Cookson's woes could serve as a warning to others
October 10, 2012

Peers won't go public with their seasonal updates until next month, but clearly Cookson felt compelled to jump the gun. Investors are getting twitchy, too, and the impending US reporting season is not helping to calm nerves.

The usual flurry of third-quarter results begins in earnest next week and General Electric sticks its head above the parapet on Friday. Just a fortnight ago, chief executive Jeff Immelt told investors he thinks the industrial side is "gaining momentum" and increased organic industrial revenue growth forecasts for this year to 10 per cent. We'll see.

Back in the UK, Cookson has already taken the pain and James Tetley, an analyst at N+1 Singer, thinks Bodycote is vulnerable, too. "In July, both firms talked of weakness in Europe during the first half, but reasonably robust growth elsewhere, particularly in North America and emerging markets," he says. "That optimism seems to have ebbed away."

Indeed, 57 per cent of Bodycote's first-half sales were from automotive and general industrials, much of that from Europe. True, the company boasts a solid aerospace business, but its shares have risen nearly a quarter since those results and sluggish growth elsewhere will hurt.
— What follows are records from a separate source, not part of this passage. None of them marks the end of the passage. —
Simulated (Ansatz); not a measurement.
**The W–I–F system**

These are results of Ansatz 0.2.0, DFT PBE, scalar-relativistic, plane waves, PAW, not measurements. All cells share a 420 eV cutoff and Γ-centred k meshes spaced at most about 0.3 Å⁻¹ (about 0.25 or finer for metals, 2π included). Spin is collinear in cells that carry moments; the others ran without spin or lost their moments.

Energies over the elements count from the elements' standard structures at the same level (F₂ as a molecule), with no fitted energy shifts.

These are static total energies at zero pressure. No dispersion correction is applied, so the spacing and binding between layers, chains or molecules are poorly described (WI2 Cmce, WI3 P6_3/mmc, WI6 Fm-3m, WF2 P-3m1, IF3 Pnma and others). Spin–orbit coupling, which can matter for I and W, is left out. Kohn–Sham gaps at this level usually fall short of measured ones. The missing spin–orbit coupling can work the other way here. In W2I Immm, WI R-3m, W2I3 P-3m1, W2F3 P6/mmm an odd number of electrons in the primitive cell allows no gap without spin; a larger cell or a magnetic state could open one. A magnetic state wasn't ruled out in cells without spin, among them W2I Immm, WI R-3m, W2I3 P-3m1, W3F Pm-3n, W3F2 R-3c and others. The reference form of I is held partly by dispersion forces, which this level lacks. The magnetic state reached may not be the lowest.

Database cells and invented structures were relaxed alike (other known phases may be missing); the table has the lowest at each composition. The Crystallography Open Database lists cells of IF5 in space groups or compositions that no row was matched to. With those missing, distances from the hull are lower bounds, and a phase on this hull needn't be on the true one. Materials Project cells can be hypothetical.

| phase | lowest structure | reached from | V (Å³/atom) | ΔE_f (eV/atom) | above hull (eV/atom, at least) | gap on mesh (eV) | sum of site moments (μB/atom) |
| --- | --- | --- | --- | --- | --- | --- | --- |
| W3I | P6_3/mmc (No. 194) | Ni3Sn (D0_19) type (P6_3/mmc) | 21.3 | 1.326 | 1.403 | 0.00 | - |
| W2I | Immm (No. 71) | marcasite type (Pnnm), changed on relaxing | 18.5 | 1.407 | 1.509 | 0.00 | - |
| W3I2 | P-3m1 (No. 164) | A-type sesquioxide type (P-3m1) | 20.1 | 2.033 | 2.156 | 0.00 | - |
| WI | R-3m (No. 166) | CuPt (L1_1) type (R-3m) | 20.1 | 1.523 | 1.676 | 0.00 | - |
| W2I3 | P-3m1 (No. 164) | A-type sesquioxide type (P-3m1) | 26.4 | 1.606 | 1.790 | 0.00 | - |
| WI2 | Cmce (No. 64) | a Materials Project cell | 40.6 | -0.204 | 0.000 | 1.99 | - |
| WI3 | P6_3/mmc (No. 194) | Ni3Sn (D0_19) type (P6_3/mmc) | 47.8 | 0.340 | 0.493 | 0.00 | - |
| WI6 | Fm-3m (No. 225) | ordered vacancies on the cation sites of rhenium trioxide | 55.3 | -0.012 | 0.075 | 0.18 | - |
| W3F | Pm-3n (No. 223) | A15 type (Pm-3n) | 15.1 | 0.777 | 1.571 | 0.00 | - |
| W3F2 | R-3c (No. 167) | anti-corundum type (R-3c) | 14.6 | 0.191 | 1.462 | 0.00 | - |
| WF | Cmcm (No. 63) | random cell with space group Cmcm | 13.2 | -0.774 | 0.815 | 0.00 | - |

"Now, Europe is probably weaker than expected and there are signs that the US is slowing, so it's difficult to see where growth is going to come from in 2013," warns Mr Tetley.

The concern is that the big heavy truck, mining and general industrial companies have already begun rebasing their expectations for next year. "There may be an element of destocking in here, but it is currently too difficult to unpick," believes Mr Tetley. This worry was illustrated on Wednesday when US diesels engines maker Cummins warned on revenues for this year, cutting guidance by $1bn to $17bn due to delays in capital spending plans by customers.